December 5, 2017

PORTLAND – About 75 affordable housing practitioners and advocates are meeting at the University of Southern Maine on Tuesday morning amidst mounting concern that Congress is days away from passing tax overhaul legislation that could drastically harm efforts to create and preserve affordable homes statewide.

The group will be joined by Diane Yentel, President & CEO of the National Low Income Housing Coalition, who called the tax proposal “unconscionable, unjust, and grossly irresponsible”. “Comprehensive tax reform could have been a once-in-a-generation opportunity to build more rungs on the ladder of opportunity by addressing one of the greatest barriers to economic success for families struggling to get by – the lack of decent, accessible and affordable homes for the lowest income people,” said Yentel. “Instead, the Republican tax bill breaks the rungs that so many Americans rely on to get ahead and threatens to slash the safety net that catches us if we fall.”

The House version of the tax reform bill includes provisions which would reduce the number of affordable homes created or preserved in Maine by nearly 50%, predominantly through the elimination of private-activity bonds, which trigger the 4% low income housing tax credits that are often used to finance affordable housing. Both the House and Senate versions also contain provisions which would reduce the value of 9% low income housing tax credits, the other principal tool used to build affordable homes in Maine. The devaluation of those credits would mean that fewer affordable homes would be built at that same time that the state’s affordable housing needs continue to grow. Census data now shows that there are only 46 rental homes affordable and available in Maine for every 100 extremely low income renter households.
Additionally, the House proposal would eliminate the federal historic tax credit, which has been used in combination with state historic tax credits to create a total of 894 new affordable homes and preserve another 251 in Maine over the past 9 years.

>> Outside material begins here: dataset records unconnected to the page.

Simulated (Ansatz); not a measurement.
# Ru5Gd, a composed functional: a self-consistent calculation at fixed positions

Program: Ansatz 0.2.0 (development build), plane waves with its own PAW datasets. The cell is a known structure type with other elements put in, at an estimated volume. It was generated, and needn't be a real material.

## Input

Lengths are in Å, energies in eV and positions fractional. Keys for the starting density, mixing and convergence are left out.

Beyond individual provisions within the different version of the bill, housing advocates are also highly alarmed by the projected $1.5 trillion increase to the federal deficit, and fear that Congress will quickly move to address that increase by cutting key domestic programs that help Mainers live healthy, productive lives.

“Providing massive, unpaid-for tax cuts for the ultra-wealthy and draining resources needed for other critical investments, including affordable housing, is an abomination,” said Greg Payne, director of the Maine Affordable Housing Coalition. “We all deserve better, and hope that Maine’s Congressional delegation will step up and show the courageous, common-sense leadership it has earned a reputation for.”